According to Thomas Friedman in The World is Flat, supply chain management has become a source of competitive advantage and profit in a flat world. He has quoted Wal-Mart’s ability of moving 2.3 billion general merchandise cartons a year down its supply chain into its stores as an example of creating value. Global supply chains that draw parts and producers from every corner of the world, from the best producers at the lowest price, are the way how to beat competitors and stay in the business.
Yossi Sheffi, an expert on supply chain management and a professor of engineering system at MIT, was quoted in Friedman (2006) as saying, “Making stuff – that’s easy. Supply chain, now that is really hard” (pp.152). Sheffi also stressed that, making these chains work is much harder than it looks and requires constant innovation and constant adjustment.
What is Supply Chain Management (SCM)?
There are many definitions of what a supply chain is. Knolmayer, Mertens and Zeier (2002) refer to the integration of all key business process across the supply chain as SCM. Dr. Roger D. Blackwell, professor of marketing at Ohio State University and author of the best-selling book, "From Mind to Market," defines SCM succinctly as "Supply chain management is all about having the right product in the right place, at the right price, at the right time and in the right condition."

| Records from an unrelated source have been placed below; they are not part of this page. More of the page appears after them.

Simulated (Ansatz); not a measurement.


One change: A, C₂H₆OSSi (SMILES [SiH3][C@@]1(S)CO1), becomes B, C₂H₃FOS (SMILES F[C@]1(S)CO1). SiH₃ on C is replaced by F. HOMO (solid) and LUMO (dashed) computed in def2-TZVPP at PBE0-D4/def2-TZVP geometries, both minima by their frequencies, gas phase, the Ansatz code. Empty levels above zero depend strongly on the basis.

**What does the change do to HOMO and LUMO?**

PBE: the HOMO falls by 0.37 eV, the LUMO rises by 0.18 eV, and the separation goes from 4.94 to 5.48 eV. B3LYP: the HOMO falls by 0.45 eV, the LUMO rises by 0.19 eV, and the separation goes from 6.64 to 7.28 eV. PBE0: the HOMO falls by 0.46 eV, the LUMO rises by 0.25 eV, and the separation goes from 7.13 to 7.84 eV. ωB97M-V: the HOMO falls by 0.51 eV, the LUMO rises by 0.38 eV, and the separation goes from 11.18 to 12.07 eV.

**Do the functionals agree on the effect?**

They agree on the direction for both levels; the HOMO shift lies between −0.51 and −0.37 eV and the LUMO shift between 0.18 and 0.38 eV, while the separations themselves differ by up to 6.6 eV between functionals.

Other definitions of SCM are summarised in the table below:
Monczka, Trent, and Handfield (1998) SCM requires traditionally separate materials functions to report to an executive responsible for coordinating the entire materials process, and also requires joint relationships with suppliers across multiple tiers. SCM is a concept, “whose primary objective is to integrate and manage the sourcing, flow, and control of materials using a total systems perspective across multiple functions and multiple tiers of suppliers.”